On Tue, 2014-05-13 at 10:00 -0400, Dave Jones wrote:
> On Tue, May 13, 2014 at 04:43:48PM +1000, Michael Ellerman wrote:
>
> > I'm consistently ending up with a watchdog that is spinning using 100% cpu.
> >
> > We are bailing out of __check_main() before clearing shm->mainpid because
> we
> > see that we are already exiting.
> >
> > if (ret == -1) {
> > /* Are we already exiting ? */
> > if (shm->exit_reason != STILL_RUNNING)
> > return FALSE;
> >
> > /* No. Check what happened. */
> > if (errno == ESRCH) {
> >
> >
> > 161 if (shm->exit_reason != STILL_RUNNING)

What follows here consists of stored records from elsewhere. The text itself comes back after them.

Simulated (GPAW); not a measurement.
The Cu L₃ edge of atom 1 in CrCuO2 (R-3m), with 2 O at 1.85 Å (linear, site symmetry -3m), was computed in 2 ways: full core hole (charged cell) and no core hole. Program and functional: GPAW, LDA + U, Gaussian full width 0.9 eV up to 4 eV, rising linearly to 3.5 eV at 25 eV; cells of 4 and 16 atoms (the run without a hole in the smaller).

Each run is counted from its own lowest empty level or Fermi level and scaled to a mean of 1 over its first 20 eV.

> > (gdb) print shm->exit_reason
> > $6 = EXIT_FORK_FAILURE
> >
> > It looks like the only other place shm->mainpid is written is in
> > trinity.c:main(), which is dead. So we are stuck forever as far as I can
> tell.
>
> Argh. I hit this exactly once a few weeks back, and thought I had fixed it.
>
> > The last thing in trinity.log is:
> >
> > [main] couldn't create child! (Cannot allocate memory)
> >
> > >From main.c:69:
> >
> > output(0, "couldn't create child! (%s)\n", strerror(errn o));
> > shm->exit_reason = EXIT_FORK_FAILURE;
> > exit(EXIT_FAILURE);
> >
> >
> > So we exited directly and didn't let the code in main() clear shm->mainpid.
> >
> > Not sure what the correct fix is.
>
> I think just clearing mainpid before we call exit is the right thing to
> do here. I'll audit all the other exit() calls too, as this might be a
> problem in other paths.
Thanks. That fix is working for me.
It still exits after a minute or so, because it fails to fork a child in
fork_children().
I have 64 cpus and 16GB of RAM, so that's only 250MB per child.
If I reduce to 32 children then it runs much longer.
I wonder though, should failing to fork a child be a fatal error? Or could it
just skip that child and continue.
cheers
--
To unsubscribe from this list: send the line "unsubscribe trinity" in
the body of a message to [email protected]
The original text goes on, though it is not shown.